When aspiring operators are being screened for selection into Delta Force, a collection of the most elite soldiers in the Army, they have to pass a series of rigorous and challenging tests, including a ruck march that they begin with no announced distance, no announced end time, and no encouragement. If they can complete this grueling ruck march, they will face a selection board and possibly join “The Unit.”
If they fall short, they go home.
Delta Force was pitched and built to be an American version of Britain’s Special Air Service by men like Col. Charles A. Beckwith, a Special Forces leader who had previously served as an exchange officer to the 22 SAS. Originally stood up in 1977, Delta was always focused on counter-terrorism.
Unsurprisingly, Beckwith got the nod to lead the unit he had helped pitch. He looked to the SAS itself for methods to winnow out those who might not be resolute at a key moment in battle, and embraced their stress event: a superhuman ruck march.
It wasn’t an insane distance, just 74 kilometers — or 40 miles. That’s certainly further than most soldiers will ever carry a ruck, but not an eye-watering number.
But SAS candidates conducted this training at the end of what were already-grueling weeks of training. And on the day of the final march, they were woken up early to start it.
But the real mind game was not telling the candidates how far they had to go or how far they had already gone. They were just told to ruck march to a set point that could be miles distant. Then, a cadre member at that point would give them a new point, and this would continue until the candidate had marched the full distance.
Beckwith told his superiors that he needed two years to stand up Delta Force, partially because he felt it was necessary to incorporate this and other elements of SAS selection and training into the pipeline, meaning that he would need to recruit hundreds of candidates to get just a few dozen final operators. President Jimmy Carter wanted a new anti-terrorism unit, and senior Army brass were initially loathe to wait two years to give it to him.

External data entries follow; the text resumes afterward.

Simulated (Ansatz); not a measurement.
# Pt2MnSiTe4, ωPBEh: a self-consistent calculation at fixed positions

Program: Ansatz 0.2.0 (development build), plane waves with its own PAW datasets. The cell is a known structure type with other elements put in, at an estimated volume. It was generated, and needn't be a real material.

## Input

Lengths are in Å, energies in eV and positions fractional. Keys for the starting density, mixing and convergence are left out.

According to his book Delta Force: a memoir by the founder of the military’s most secretive special operations, Beckwith had to fight tooth and nail to get enough candidates and time for training, but he still refused to relax the standards. Beckwith successfully argued that, to make a unit as capable or better than the SAS, the Army would have to fill it with men as tough or better.
This couldn’t just be men great at shooting or land navigation or even ruck marching. It had to be those people who would keep pushing, even when it was clearly time to quit.
To make his argument, he pointed to cases where capable men had failed to take appropriate action because, as Beckwith saw it, their resolve had failed. He pointed to the 1972 Olympics in Munich where great German marksmen failed to take out hostage takers early in the terror attack because they simply didn’t pull the trigger.
Beckwith needed guys who could pull the trigger, he knew that the SAS process delivered that, and he didn’t want to risk a change from the SAS mold that might leave Delta with people too reluctant to get the job done during a fight.
And so, the “Long Walk” was born into Army parlance. This is that final ruck march of selection. It’s 40 miles long, it’s conducted on the last day of training when candidates are already physically and mentally completely exhausted, and the rucksacks weigh 70 pounds.
Oh, and there is an unpublished time limit of 20 hours. And candidates can’t march together, each gets their own points and has to walk them alone. And, like in the SAS version, they don’t actually ever know the full course, only their next point.
Finally, while the first classes conducted the Long Walk at Fort Bragg, North Carolina, later iterations had to conduct the exercise in the mountains of West Virginia, adding to the pain and exhaustion.
Even men like future Lt. Gen. Jerry Boykin, who came to the course after the existence and general distance of the Long Walk were known, talked about how mentally challenging the uncertainty would be. He lost 15 pounds in the tough training that led to the march, and then he struggled on the actual event.
In his book, Never Surrender: A Soldier’s Journey to the Crossroads of Faith and Freedom, Boykin says that he was exhausted by the 8-hour mark. Having started before dawn, he would still have to walk deep into the night with his heavy ruck to be successful, praying that every point was his last.
But the next point wasn’t the last. Nor was the one after that, or the one after that. The cadre assigning the points cannot cheerlead for the candidate, nor can they tell the candidate if they’re doing well or if they’re marching too fast. Either the candidate pushes themself to extreme physical and mental limits and succeeds without help or encouragement, or they don’t.
In Boykin’s class of 109, only about 25 people even made it to the Long Walk, and plenty more washed out during that test. Freezing in the weather and exhausted from the weight, terrain, and distance, Boykin did make it to the end of the course. But, interestingly, even completing the prior training and the Long Walk does not guarantee a slot in Delta. Instead, soldiers still have to pass a selection board, so some people train for months or years, are marched to exhaustion every day for a month during training, have to complete the Long Walk, and then they get turned away by the board, are not admitted, and don’t become capital “O” Operators.
Delta Force has undoubtedly made America more lethal and more flexible when it comes to missions, but there are strict standards that ensure that only the most fit soldiers can compete in this space. And the Long Walk forces everyone but the most tenacious out.